Tuesday: 27. 09.
2016 Chatelaillon Plage – Palmyre (83kms)
I had left my very gentile hotel by 08.30 having consumed
what passes for a normal breakfast of croissants, bread , juice and coffee: all
very delicious but this morning,
unusually, I would have preferred an English breakfast of bacon, eggs and fried
bread! I collected my bike from the laundry room (it does reside in some very
inappropriate places) and set off along a sea front no longer populated by
seething sun worshippers, but by bins! Just another hazard for the unsuspecting
cyclist on bin collection day.



Pedalling along canals is not the most exciting or
exhilarating activity but it can be exacerbated by the poor quality of the
track. In fact, this particular 650 metres of track was unridable. It was
preceded by a notice which apologised for its unsuitablilty as a cycle track
promising reparation very soon. The worst yet.
This difficulty was very soon followed by yet another sign
indicating a ‘route barre’. In fairness, I was already misplaced in Marennes
but a road under serious repair did nothing to help. However, the usual
practice of stopping and head scratching produced the usual helpful response
from a group of the workmen. I produced my map and explained my predicament.
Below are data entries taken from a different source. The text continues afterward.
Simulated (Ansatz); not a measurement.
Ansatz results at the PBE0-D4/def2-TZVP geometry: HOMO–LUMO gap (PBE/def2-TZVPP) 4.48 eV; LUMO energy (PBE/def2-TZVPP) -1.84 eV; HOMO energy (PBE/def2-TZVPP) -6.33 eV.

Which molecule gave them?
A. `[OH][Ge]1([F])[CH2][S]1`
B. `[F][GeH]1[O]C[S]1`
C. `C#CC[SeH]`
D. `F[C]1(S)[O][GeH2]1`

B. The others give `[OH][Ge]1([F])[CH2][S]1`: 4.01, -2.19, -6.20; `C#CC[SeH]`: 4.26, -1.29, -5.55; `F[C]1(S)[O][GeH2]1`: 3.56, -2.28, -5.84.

There ensued an animated conversation between colleagues until finally the
dilemma was resolved and the onward route explained. My rescuers kindly removed
sufficient barriers for me to pass and even lifted and carried my trailer until
we both reached the tarmac. A few kilometres later I was on the approach to the
Le Pont de Marennes and imposing bridge spanning the river Seudre. Alas, it was impossible to experience the
undoubtedly spectacular view as the cycle lane, as is ever the case, was just
wide enough to incorporate a bicycle and trailer and /or panniers with less
than a hairs breadth separating cyclist from motorised traffic much of which
was quite large! Having survived the dice with death or serious injury, the canal
path took on a whole new persona and, tranquillity restored, I took a drinks
and nibbles stop. Who should come by but my nice Frenchman. How I had
transpired to get ahead of him remains a mystery but his assurance that the
next thirty kilometres of track was of good surface was indeed, welcome news and true. It also provided my first
ever sighting of genuine wild boar, three of which tripped across the road not
20 metres in front of me.
Making the decision that Royan might be a step too far, I
finished the day in Palmyre. Not a very beautiful place and the hotel was the
most expensive yet and staffed by yet another indifferent concierge but, in its
defence, the food both at dinner and breakfast was excellent. A balcony off my
room was transformed into a makeshift drying room for the smellier bits of my
clothing. Yah boo to indifferent receptionists!
Tomorrow will take in the ferry from Royan across the
Gironde estuary tides permitting!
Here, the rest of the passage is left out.